Prep time: 15 minutes
- 1 1/4 cups oat flour
- 1 cup almond flour
- 1/4 teaspoon salt
- 1/4 teaspoon baking soda
- 1/3 cup organic coconut oil
- 3 tablespoons maple syrup
- 2 tablespoon unsweetened almond milk
- 1 tablespoon vanilla extract
- 1/2 cup dates
- 5 tablespoons maple syrup
- 1/4 cup coconut oil
- 1/2 teaspoon vanilla extract
- 1/4 teaspoon sea salt
- 1 1/2 cups pecans, chopped
Preheat the oven to 350 degrees F
1. For the filling, soak the dates in warm water for 10 minutes, drain, pit and place in a blender.
2. Add the maple syrup, coconut oil, vanilla and salt, blend till smooth.
3. In a bowl, mix the blender contents with the pecans. Set aside.
4. For the dough, mix all the dry ingredients together then add the coconut oil, vanilla, maples syrup and almond milk. Mix thoroughly.

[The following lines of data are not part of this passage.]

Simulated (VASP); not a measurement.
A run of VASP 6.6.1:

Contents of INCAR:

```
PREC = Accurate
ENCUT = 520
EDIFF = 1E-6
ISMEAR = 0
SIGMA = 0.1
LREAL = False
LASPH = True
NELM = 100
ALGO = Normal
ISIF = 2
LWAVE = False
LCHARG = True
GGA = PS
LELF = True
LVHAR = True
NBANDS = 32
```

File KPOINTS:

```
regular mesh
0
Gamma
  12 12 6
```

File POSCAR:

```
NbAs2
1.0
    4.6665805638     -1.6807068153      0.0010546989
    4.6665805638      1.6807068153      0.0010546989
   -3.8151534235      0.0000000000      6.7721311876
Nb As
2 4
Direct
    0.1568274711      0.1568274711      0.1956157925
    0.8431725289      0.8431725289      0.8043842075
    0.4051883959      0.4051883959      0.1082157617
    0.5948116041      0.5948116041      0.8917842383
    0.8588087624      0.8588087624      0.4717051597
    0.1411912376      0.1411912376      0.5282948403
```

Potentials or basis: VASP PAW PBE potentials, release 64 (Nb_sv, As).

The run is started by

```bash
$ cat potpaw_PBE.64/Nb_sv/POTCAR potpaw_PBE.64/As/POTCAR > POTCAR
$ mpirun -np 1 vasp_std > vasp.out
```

4. Roll the dough into small balls (1 1/2 tablespoon worth) and place on a greased cookie sheet. Lightly flatten the balls and use your fingers to make a well, or indentation resembling a mini pie.
5. Generously fill the cookies with the pecan filling and bake for 10-15 minutes, rotating the cookies 180 degrees after 7 minutes.
6. Take them out and let them completely cool.